Plato’s sacred geometry: In Euclidean geometry there are five Platonic solids. Each of them was associated with an element, and since there are five, one of these shapes were considered sacred by the old Greeks, and to know the shape, and to share that knowledge was punishable.
Platonic solids have clear definitions, to quote Wikipedia:
A Platonic solid is a regular, convex polyhedron with congruent faces of regular polygons and the same number of faces meeting at each vertex.
There are only five shapes that meets this criteria, though there are expanded versions.
Fire: tetrahedron. Tetra meaning four faces consisting of four triangles, and obviously the result is a pyramid:
Earth: a hexahedron is, as the name indicates, a shape with six faces, and therefore consists of six squares. A dice:
Air: the octahedron; is an eight-faced shape, and we are back at triangles:
Water: icosahedron is a shape with 20 faces, and hence made up of triangles:
I have saved the dodecahedron last. Dode- meaning 12, it is a 12-faced shape consisting of pentagons. It is not the one with most faces, but it is probably the most complex one, and it was seen as the sphere of the universe, the shape of which the cosmos itself is made. There is another point here, as the whole idea for us to see a 12-sided something as a sphere of anything a little odd. But consider: make a dodecahedron out of leather or fabric, and it is the one that most resembles a perfect sphere (footballs are not dodecahedrons, they have both pentagons and hexagons. So nothing very sacred about football. But we all new that.).

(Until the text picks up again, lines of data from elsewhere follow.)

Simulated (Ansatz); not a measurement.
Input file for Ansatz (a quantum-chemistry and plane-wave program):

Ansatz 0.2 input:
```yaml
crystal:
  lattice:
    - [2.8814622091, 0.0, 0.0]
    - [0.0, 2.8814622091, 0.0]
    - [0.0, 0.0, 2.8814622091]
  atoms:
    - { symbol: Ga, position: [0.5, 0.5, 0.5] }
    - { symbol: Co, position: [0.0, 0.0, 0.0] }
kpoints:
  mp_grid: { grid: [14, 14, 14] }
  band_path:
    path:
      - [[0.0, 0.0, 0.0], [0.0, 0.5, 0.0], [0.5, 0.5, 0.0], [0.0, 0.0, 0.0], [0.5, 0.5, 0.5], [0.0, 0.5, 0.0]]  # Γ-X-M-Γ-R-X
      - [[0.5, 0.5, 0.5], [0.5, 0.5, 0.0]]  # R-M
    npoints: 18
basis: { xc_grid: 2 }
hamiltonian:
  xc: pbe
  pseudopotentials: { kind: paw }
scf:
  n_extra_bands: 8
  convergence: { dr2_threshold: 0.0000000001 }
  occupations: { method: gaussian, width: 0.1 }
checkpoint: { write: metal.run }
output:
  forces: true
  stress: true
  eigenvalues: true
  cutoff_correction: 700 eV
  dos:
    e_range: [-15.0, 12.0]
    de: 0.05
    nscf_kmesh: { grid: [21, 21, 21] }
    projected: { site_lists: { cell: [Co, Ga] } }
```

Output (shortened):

All this sacred la-di-da has, of course, reached the new-agers, and dodecahedrons can be found in a lot of their symbolism. To me, that is between mildly ridiculous and stupid. Though I am useless at math, I find the thought of Platonic solids, the ancient greeks, the patterns in nature, the building blocks of fractals delightful. The adventure to seek knowledge and enlightenment should never stop, and to wonder at nature does not mean there is a straight line from there to religion or quasi-religion, just because there are things we cannot yet understand, or just because something is ancient or pretty.
On an interesting note, Carl Sagan (all hail, master nerd!) wrote the book Contact where the drawings of a machine were transmitted to earth. The shape of this machine was a dodecahedron. Coincidence? I think not.
Maybe the most famous artist of our time to play with math and symmetry was M.C. Escher. As a child, I bought a book where you could build your own geometric models with his art. It was endless hours of fiddling with the cardboard inserts, glue and at times mind-boggling how the movable paper models could endlessly move. He must have been pretty obsessed by geometry, symmetry, and fractals.
I have made some dodecahedrons and polyhedra myself, that will be a post for another time, but here is a taste:
The odd thing is; I am not even a fan of symmetry. But I suppose beauty will not be denied.